The United States and China agreed Wednesday that companies of the two countries should not conduct business with U.N.-sanctioned North Korean entities as part of increased pressure on Pyongyang to curb its "illegal" nuclear and missile programs.

"We reaffirmed our commitment to implement in full all relevant U.N. Security Council resolutions," U.S. Secretary of State Rex Tillerson told reporters after an inaugural high-level security meeting with senior Chinese officials in Washington.

"For example, we both agreed that our companies should not do business with any U.N.-designated North Korean entities in accordance with these resolutions," he said.

Citing money laundering, malicious cyber activity and the extortion of North Korean laborers, Tillerson said North Korean leader Kim Jong Un's regime has engaged in "a number of criminal enterprises that help fund its weapons programs," and urged China to "step up our efforts to help to curtail these sources of revenue."

"Countries around the world and the U.N. Security Council are joining in this effort, and we hope China will do their part as well," the top U.S. diplomat said.

The United States has been pushing China to tighten sanctions on North Korea, believing that Beijing -- by far the largest trading partner of Pyongyang and a major oil supplier to the country -- has not fully exerted its influence and economic leverage over North Korea to change its provocative behavior.

During Wednesday's talks, the United States "reiterated to China that they have a diplomatic responsibility to exert much greater economic and diplomatic pressure on the (North Korean) regime if they want to prevent further escalation in the region," Tillerson said.

In the first round of the U.S.-China Diplomatic and Security Dialogue, Tillerson and Defense Secretary Jim Mattis hosted State Councilor Yang Jiechi, China's top foreign policy official, and Gen. Fang Fenghui, chief of the Joint Staff Department of the People's Liberation Army.

The nuclear and missile threat posed by North Korea was a top priority in the talks, a new framework launched by U.S. President Donald Trump and Chinese President Xi Jinping at their meeting in Florida in April.

North Korea has conducted five nuclear tests and appears to have made progress in developing a nuclear-tipped intercontinental ballistic missile that could strike as far as the U.S. mainland.

Mattis said after the meeting that the two sides "affirmed our strong commitment to cooperate, including through the U.N., to realize our shared goal of denuclearization of the Korean Peninsula."

Signaling U.S. frustration over China's perceived reluctance to further tighten the economic screws on North Korea, Trump wrote in a tweet Tuesday, "While I greatly appreciate the efforts of President Xi & China to help with North Korea, it has not worked out. At least I know China tried!"

Trump has told Xi that the United States will impose sanctions on Chinese companies with links to North Korea's nuclear and missile development if Beijing fails to crack down on such entities, Tillerson said at a congressional hearing last week.
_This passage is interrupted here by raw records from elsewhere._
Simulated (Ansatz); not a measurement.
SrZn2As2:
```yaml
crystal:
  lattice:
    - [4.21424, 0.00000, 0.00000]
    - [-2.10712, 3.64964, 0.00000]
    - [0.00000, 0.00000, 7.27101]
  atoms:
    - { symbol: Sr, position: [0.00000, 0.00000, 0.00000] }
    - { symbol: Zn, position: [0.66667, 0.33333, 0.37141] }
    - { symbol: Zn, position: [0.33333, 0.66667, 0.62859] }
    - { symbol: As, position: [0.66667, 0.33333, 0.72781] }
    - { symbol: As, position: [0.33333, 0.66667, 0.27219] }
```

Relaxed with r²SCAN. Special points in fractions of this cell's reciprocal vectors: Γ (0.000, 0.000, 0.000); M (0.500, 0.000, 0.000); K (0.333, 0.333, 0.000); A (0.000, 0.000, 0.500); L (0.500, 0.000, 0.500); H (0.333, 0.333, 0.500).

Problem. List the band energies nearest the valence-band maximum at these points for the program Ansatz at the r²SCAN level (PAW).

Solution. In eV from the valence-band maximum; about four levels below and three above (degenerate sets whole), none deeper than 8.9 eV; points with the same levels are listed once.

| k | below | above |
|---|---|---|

The United States has provided China with a list of entities Washington believes Beijing needs to take action against, he said.

Wednesday's talks came amid rising calls in the United States for tougher sanctions on North Korea after the death Monday of Otto Warmbier, an American university student released by the country last week in a coma after more than 17 months' imprisonment for what Pyongyang said was an attempt to steal an item bearing a propaganda slogan.

"There's no way that we can look at a situation like this with any kind of understanding," Mattis said. "This goes beyond any kind of understanding of law and order, of humanity, of responsibility towards any human being."

Turning to competing territorial claims between China and its smaller neighbors such as the Philippines and Vietnam in the South China Sea, Tillerson indicated the United States told China to stop its island building and militarization of outposts in disputed areas of the sea.

"We oppose changes to the status quo of the past through the militarization of outposts in the South China Sea and excessive maritime claims unsupported by international law," he said, in a veiled criticism of Beijing's unilateral claim of almost the whole of the sea.

Among other issues, the two sides agreed to increase coordination in the global fight against terrorism and Islamic State extremists, as well as to step up risk-reduction efforts between the two armed forces and exchange of officers to improve transparency and mutual understanding, according to Mattis.